Gabe Pressman, a pioneering TV newsman who was a fixture in New York City journalism for six decades, has died at 93.

Pressman, who died Friday, was one of the first reporters to take a camera crew into the streets for live coverage.

“All I know, I was alone out there. I was the only one holding the mike,” he told The New York Times in 1998.

Pressman became a reliable and engaging source for many New Yorkers who tuned into local stations like WNBC and WNEW.

He was honoured with many accolades — 11 Emmy Awards, a Peabody and the George Polk Award — for his original reporting, uncovering topics like homelessness and the mentally ill. He also served as president of the New York Press Club from 1997 to 2000.

The Bronx native was the son of two Jewish immigrants who supported his deep interest in reporting. Pressman showed promise at a young age, having started a family newspaper at 8 or 9. He was known by family and friends for his love of all things news and public affairs. 

Pressman received his bachelor’s degree from New York University and his master’s from Columbia University’s Graduate School of Journalism. He served in the Navy as a communications officer from 1943 to 1946. Following World War II, Pressman toured Europe on the Pulitzer Traveling Fellowship to report for Overseas News Agency, a subsidiary of the Jewish Telegraphic Agency, and The New York Times.

Beginning in 1956, Pressman was a daily reporter for WRCA-TV, the predecessor of WNBC, where he would serve for over half a century.

Peers and colleagues recognised Pressman for his ability to cover a wide range of issues, from subway accidents to election scandals, in a thorough yet tenacious manner. Pressman also interviewed a number of cultural and political icons throughout his career including Fidel Castro, Marilyn Monroe, Malcolm X, and politicians on the local and national level. 

In October 1982, during an interview from Jerusalem for WNBC-TV’s “News Forum,” Pressman asked then-opposition Labor Party leader Shimon Peres if Israel was guilty of “immorality” in the massacre of hundreds of Palestinian civilians by Christian Phalangist forces in the Shatila and Sabra refugee camps of south Lebanon.

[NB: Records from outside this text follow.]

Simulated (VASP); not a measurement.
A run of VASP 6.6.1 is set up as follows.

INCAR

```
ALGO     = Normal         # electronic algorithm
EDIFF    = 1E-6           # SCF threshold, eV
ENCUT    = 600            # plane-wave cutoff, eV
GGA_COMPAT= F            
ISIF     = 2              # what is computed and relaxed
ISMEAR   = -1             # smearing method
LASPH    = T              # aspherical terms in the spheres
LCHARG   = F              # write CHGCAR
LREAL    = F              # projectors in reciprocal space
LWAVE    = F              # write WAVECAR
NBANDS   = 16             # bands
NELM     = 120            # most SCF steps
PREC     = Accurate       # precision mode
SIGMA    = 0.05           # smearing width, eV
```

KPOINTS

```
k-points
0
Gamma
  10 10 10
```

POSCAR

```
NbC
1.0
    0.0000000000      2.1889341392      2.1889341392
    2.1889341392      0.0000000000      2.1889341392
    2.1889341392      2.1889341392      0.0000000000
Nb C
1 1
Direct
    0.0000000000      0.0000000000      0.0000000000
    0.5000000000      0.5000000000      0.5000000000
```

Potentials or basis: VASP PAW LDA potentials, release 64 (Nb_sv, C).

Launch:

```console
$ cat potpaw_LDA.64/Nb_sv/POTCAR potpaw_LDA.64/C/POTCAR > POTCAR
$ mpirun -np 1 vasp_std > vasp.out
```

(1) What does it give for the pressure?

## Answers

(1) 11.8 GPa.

Peres replied: “I would never imagine in my darkest dreams that there would be a single Israeli that would ever give his hand to a massacre of innocent people. I don’t buy it.”

Pressman did not retire — until his last few days he was active at WNBC. 

“He was truly one of a kind and represented the very best in television news reporting,” Eric Lerner, the New York station’s president and general manager, said of Pressman’s legacy and influence. “Gabe was still coming to work and thinking about the next story. He was a treasured colleague and friend to all of us and he will be missed.”

Pressman is survived by his wife, four children, eight grandchildren and one great-grandson.